According to a statement from his order, it was Bishop Shi who "after decades of persecution and isolation, restored religious life in his diocese, and the Catholic Church's relations with the civil authorities."

Nicholas Shi was born in 1921, just three years before the Order of Augustinian Recollects arrived at the Henan Mission (present-day Shangqiu).
 
He entered the Augustinian minor seminary in his native municipality, and made his profession Jan. 16, 1940. After studying philosophy and theology, he was ordained a priest on July 29, 1948.

Shortly after Father Shi's ordination, Spanish religious were expelled from China and native religious were dispersed or sent to concentration camps. His mission was thus closed.

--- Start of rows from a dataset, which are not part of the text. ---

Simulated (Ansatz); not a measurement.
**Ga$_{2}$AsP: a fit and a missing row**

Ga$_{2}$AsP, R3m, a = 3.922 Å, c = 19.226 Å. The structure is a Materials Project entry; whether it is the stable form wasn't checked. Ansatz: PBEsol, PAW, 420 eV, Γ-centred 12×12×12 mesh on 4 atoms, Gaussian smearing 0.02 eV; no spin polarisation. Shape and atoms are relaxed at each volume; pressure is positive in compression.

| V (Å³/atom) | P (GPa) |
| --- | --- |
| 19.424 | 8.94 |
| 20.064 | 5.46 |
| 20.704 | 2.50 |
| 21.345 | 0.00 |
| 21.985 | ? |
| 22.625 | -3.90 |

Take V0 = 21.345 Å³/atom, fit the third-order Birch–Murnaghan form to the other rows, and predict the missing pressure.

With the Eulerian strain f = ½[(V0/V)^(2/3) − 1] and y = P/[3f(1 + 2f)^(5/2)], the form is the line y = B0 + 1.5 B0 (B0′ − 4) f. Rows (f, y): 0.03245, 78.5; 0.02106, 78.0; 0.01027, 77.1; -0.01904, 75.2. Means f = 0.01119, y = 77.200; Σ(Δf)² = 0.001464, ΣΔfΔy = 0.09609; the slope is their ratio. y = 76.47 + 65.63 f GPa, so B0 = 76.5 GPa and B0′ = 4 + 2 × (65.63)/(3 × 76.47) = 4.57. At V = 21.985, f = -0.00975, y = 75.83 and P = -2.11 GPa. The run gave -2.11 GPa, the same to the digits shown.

Father Shi was soon after appointed episcopal vicar, until he was finally prohibited from exercising any pastoral action.
 
He first became an oculist, but later was consigned for three years to a brick factory to be "re-educated." He was imprisoned for two years and lived in miserable conditions suffering the public contempt of the authorities.
 
However, behind closed doors, he did not cease his pastoral work, undertaking constant visits to Christian homes and leading underground liturgical celebrations. His human qualities were appreciated even by those who guarded him.
 
Deng Xiao Ping's coming to power and the 1979 Cultural Revolution enabled the priest to get a "rehabilitation letter." He was assigned to teach English, a job he held until his retirement.
 
Soon after, he managed to contact the Augustinian Recollects through letters written to addresses in Manila he had memorized as a young man. The contact was unexpected on both sides: Father Shi was not sure if the order still existed, having been told during his psychological torture that it was gone; the Augustinians themselves did not know if any Chinese religious were still alive.

Re-building
 
Retired from his teaching tasks, he returned to Shangqui in 1980 to dedicate himself solely to pastoral work. He succeeded in having the civil authorities return to the Church all the goods they had confiscated since 1948. He re-opened the parish and contacted some of the Augustinian religious who were still in China after the dispersion. He also began to receive visits from foreign religious, once permission was granted for travel within China.
 
For years he engaged in negotiations with civil authorities, eventually gaining permission to have communities of religious in his diocese. In 1991, he was made bishop.
 
"Nicholas Shi deserves a place of honor in the history of the Order and in the Catholic Church in China," the Augustinian statement affirmed. "His humility, discretion, ability to react and prudence led him to maintain a tense but respectful relationship with the authorities. His figure attracted many of his compatriots to Catholicism and the religious life.
 
"He was a person of profound spiritual life, deep faith and uncommon intelligence. Never having lived outside of China, he wrote in Latin, English and Spanish, and was able to translate official texts. When he made contact with the first Spanish religious, after almost 40 years without speaking, hearing or reading a word of Spanish, he had no problem writing letters and reports in this language with an astounding perfection."
 
"His love for the Order of Augustinian Recollects in which he was formed, to which he belonged and which he re-established in his diocese, with a great vocational flowering, was a feature that all Augustinians recognize and thank him for."